Description
Hi there!
Since version 12, PostgreSQL has supported a WHERE
clause within COPY ... FROM
statements:
COPY table_name [ ( column_name [, ...] ) ]
FROM { 'filename' | PROGRAM 'command' | STDIN }
[ [ WITH ] ( option [, ...] ) ]
[ WHERE condition ]
It functions similarly to the WHERE
clause used within SELECT
statements, subject to some restrictions regarding subqueries.

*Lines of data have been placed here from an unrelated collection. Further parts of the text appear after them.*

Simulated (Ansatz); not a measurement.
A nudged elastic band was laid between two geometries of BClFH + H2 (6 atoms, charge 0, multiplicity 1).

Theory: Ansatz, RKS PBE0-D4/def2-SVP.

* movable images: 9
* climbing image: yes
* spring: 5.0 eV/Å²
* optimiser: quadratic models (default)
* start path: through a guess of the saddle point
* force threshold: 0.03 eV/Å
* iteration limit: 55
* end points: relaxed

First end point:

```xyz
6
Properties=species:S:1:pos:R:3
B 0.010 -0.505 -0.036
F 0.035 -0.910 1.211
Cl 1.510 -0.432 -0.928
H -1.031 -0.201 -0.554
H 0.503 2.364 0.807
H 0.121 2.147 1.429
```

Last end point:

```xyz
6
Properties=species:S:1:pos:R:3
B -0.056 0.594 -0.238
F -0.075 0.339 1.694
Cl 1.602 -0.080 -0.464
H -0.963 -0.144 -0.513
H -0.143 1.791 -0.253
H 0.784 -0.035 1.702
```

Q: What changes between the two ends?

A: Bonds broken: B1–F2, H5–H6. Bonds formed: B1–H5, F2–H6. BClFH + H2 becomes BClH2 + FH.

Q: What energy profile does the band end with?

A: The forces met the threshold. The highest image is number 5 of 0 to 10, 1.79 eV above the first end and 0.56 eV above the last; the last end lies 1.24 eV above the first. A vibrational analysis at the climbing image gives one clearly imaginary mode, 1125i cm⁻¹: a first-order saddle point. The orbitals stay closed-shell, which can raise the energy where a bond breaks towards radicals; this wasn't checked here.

Recently I've found myself in a situation where I am performing a bulk insert of CSV-formatted data from a remote machine, but would like to skip certain rows - such as those containing null values. From what I can tell, the existing Connection.copy_to_table
helper doesn't support this, and I'd need to drop down to private API (the underlying Connection._protocol._copy_in
machinery)
I'd appreciate some publicly exposed way of doing this - the simplest approach that comes to mind would be adding a where
kwarg to Connection.copy_to_table
as well as the Connection._format_copy_opts
method. Usage could then look something along the lines of
await conn.copy_to_table("cool_table", source="important_file.csv", where="important_value = 42")
I'm not sure if this is satisfactory, though. There would also need to be some consideration regarding earlier Postgres versions that don't support COPY ... FROM
using a WHERE
clause.
Please let me know your thoughts - I'm happy to open a PR for implementation if necessary.